Brent Scowcroft Center Nonresident Senior Fellows for Military Affairs and National Security Policy David Barno and Nora Bensahel cowrite for War on the Rocks on the various challenges facing NATO and what steps it can take now to support its members and prepare for what’s next:

To paraphrase Mark Twain, rumors of NATO’s death have been greatly exaggerated.

Last week’s deadly terrorist attacks in Paris underscore the changing security threats confronting the alliance. Just two years ago, the biggest issues facing the six-decades-old organization were defending NATO’s European members from Iran’s nascent ballistic missile program and reestablishing domestic support in the aftermath of its deeply divisive operation in Afghanistan.

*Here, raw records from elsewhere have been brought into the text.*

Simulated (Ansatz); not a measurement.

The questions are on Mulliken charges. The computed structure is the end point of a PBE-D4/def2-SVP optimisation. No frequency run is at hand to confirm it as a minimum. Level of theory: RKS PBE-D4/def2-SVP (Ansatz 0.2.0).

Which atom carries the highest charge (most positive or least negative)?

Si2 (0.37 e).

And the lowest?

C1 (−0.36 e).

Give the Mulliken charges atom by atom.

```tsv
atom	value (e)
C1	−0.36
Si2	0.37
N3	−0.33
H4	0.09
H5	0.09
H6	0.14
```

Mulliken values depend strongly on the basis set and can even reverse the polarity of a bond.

Yet today, NATO is facing a two-front war that is very much close to home. To the south, NATO faces new threats driven by Islamist extremism across the breadth of the Middle East and North Africa. The Paris attacks painfully demonstrate the increasing danger of overseas extremism brought home. Further, the hundreds of thousands of refugees fleeing from these and other conflicts and crossing Europe’s borders affect nearly every NATO member. These new threats from the south are joined by a revitalized older one from the east: Vladimir Putin has re-asserted Russia’s long-standing threat to the alliance and his European neighbors after a period of hopeful but uneasy détente. NATO must now confront two very different — and difficult — types of threats at the same time.